At least there is a good side effect for the rise in petrol prices in Jordan. People and institutions are starting to think about sources of renewable energy: solar, wind and geothermal.
Of course, our streets are becoming ever more crowded with Hummers and other gas guzzlers, which is not exactly a sign of energy awareness. But at least there seems to be some official and academic interest in utilizing alternatives to oil. We have plenty of sun in the country and many people do utilize that for hot water. So that’s at least a start.
In my opinion, Jordan should adopt a radical, ambitious policy to invest in renewable energy technology. We have every incentive to do so. Why can’t we become the Middle East’s No.1 renewable energy leader (OK, Israel probably has beat us to that). Aqaba should be the starting point! I imagine a future of a high tech Arabia on the Red Sea..
Today I was excited to read a Jordan Times article about an exhibition of German renewable energy technologies, to be opened on May 15 at the premises of the German Jordanian University. I am pasting it in full as the JT does not have a archive.
AMMAN (JT) — A display of renewable energy technology opens today under the title “Renewables Made in Germany,” focusing on products from the European country that covers almost 5 per cent of the national electricity consumption by wind power.

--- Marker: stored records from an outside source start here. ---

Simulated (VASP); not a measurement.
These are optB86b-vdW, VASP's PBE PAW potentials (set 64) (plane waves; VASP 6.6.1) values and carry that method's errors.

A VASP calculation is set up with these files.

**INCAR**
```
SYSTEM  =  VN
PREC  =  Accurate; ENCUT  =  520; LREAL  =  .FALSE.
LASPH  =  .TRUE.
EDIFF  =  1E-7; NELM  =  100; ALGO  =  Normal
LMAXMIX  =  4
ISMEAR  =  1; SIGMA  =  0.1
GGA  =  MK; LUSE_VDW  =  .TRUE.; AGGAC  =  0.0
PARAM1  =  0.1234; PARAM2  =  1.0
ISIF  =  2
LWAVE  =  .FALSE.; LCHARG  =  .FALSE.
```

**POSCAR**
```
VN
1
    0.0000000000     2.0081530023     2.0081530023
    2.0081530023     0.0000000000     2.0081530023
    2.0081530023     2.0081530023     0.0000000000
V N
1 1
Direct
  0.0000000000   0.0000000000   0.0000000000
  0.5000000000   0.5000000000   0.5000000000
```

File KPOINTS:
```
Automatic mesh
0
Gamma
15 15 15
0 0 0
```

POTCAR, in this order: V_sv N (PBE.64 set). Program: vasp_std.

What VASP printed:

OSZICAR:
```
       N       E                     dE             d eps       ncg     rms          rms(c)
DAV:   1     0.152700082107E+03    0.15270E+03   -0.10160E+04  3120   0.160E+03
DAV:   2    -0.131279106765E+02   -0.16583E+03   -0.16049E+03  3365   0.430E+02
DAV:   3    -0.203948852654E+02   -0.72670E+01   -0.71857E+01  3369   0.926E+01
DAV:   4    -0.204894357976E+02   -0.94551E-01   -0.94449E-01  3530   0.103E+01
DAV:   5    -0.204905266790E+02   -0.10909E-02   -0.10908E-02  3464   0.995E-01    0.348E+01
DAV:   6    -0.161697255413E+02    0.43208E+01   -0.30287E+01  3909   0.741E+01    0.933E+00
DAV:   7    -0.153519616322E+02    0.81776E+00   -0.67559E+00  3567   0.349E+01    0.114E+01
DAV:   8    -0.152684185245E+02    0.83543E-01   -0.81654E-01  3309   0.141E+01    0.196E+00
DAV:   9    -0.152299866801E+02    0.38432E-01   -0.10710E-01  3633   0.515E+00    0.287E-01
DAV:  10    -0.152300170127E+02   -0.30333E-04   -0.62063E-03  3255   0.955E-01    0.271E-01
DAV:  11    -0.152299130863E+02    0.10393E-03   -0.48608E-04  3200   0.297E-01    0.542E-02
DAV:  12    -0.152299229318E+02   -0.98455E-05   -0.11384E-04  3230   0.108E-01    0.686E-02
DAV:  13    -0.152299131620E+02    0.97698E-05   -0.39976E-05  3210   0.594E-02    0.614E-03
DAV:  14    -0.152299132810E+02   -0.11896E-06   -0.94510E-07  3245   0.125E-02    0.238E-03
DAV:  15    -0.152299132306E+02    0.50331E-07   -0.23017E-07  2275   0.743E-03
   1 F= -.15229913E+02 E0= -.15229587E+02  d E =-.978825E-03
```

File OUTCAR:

The exhibition comes at a time when international market prices for crude oil are straining the national budget as well as Jordanian households and businesses, according to a statement released by the German embassy in Amman.
Wind energy, solar power and geothermal heat seem to be promising options in Jordan, and they can be exploited in many ways and at different scales, the statement said.
Solutions range from solar collectors for warm water, heating, and cooling at the household level; over photovoltaic generation of electricity for housing units or remote locations; to energy for the national grid provided by wind farms or solar thermal power plants.
The exhibition, which will be officially opened on May 17, is open to the public from May 15 to 31 at the premises of the German Jordanian University (GJU), currently located on the campus of the Royal Scientific Society (RSS).
Renewable energies and energy efficiency are also the focus of an international conference in Amman on May 23 and 24 bringing together decision-makers from politics, business and science.
The conference, organised by the Friedrich-Ebert-Stiftung (FES) Amman in cooperation with the Royal Scientific Society (RSS) and the National Energy Research Centre (NERC), will offer a platform to discuss strategies and options to increase the use of renewables and enhance energy efficiency in Jordan.